Runtime: 95 minutes
Director/Writer: Ryan Coogler
Stars: Michael B. Jordan, Melonie Diaz, Octavia Spencer
By Morgan Roberts
It is sadly not an uncommon story. Especially in the United States. “Unarmed Black Man Killed by Police.” Trayvon Martin. Eric Garner. Philandro Castile. Michael Brown. Ryan Coogler’s directorial debut, “Fruitvale Station” (2013) took an intimate look at the life and murder of one young man named Oscar Grant III.
The film starts with actual cell phone footage from the train platform minutes into the new year. You see the bystanders calling out police for accosting a group of men, Grant among them. There’s a scuffle. And a bang.
Coogler consciously highlights the dehumanization of people of color. How, instantaneously, stereotypes fill in the void of conversation.
Instead of reducing Grant to the headlines that followed, Coogler brought humanity back to the man who had it snuffed out at the age of 22. He gives us a snapshot into who Grant was. A young man trying to find his way in a world with all the odds stacked against him. Grant is portrayed earnestly and authentically by Michael B. Jordan, who breathes life into Grant. It is a harrowing performance.
One that does not sugarcoat poor decisions, does not condone all behaviors, but gives context and complexity to a human being. Jordan shows him trying to be a good partner to girlfriend Sophina (Melonie Diaz), striving to make him mother (Octavia Spencer) proud, and doing all he can for his daughter Tatiana (Ariana Neal). Jordan makes Grant flawed like the rest of us, but also makes him just as deserving of care, compassion, and love like any other person.
Coogler consciously highlights the dehumanization of people of color. How, instantaneously, stereotypes fill in the void of conversation. He does so in factitious scene where Grant encounters a wounded pitbull. Pitbulls are like people – and specifically men – of color. Demonized by society for arbitrary reasons.
“Fruitvale Station” not just shines a light on the issue, but humanizes black men when the world tries to strip them of their personhood.
I remember seeing “Fruitvale Station” in theaters. It was less than 24 hours after the verdict of the Trayvon Martin trial, where the grown man who assaulted him and then killed him was acquitted. I remember feeling a need to see it that day. But I had trepidations. Me, a young white person, was surrounded by old white people. I was afraid the demographic of my fellow moviegoers would be filled with the same hatred and prejudice that perpetuates this.

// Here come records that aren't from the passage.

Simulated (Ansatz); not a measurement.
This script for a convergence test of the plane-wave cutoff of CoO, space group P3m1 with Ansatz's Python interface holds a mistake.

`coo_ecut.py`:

Instead, my preconceived notions were met with humanity. A group of individuals sobbing and sniffling their way through this heartbreaking story, this heartbreaking film. It was a visceral moment. I felt the weight of it.
While Coogler gave a space for Oscar Grant, the story is sadly not unusual. Sandra Bland, Tamir Rice, Freddie Gray, Antwon Rose. Just too many to name. “Fruitvale Station” not just shines a light on the issue, but humanizes black men when the world tries to strip them of their personhood. “Fruitvale Station” is a raw, emotional film. And it is one that should be mandatory watching.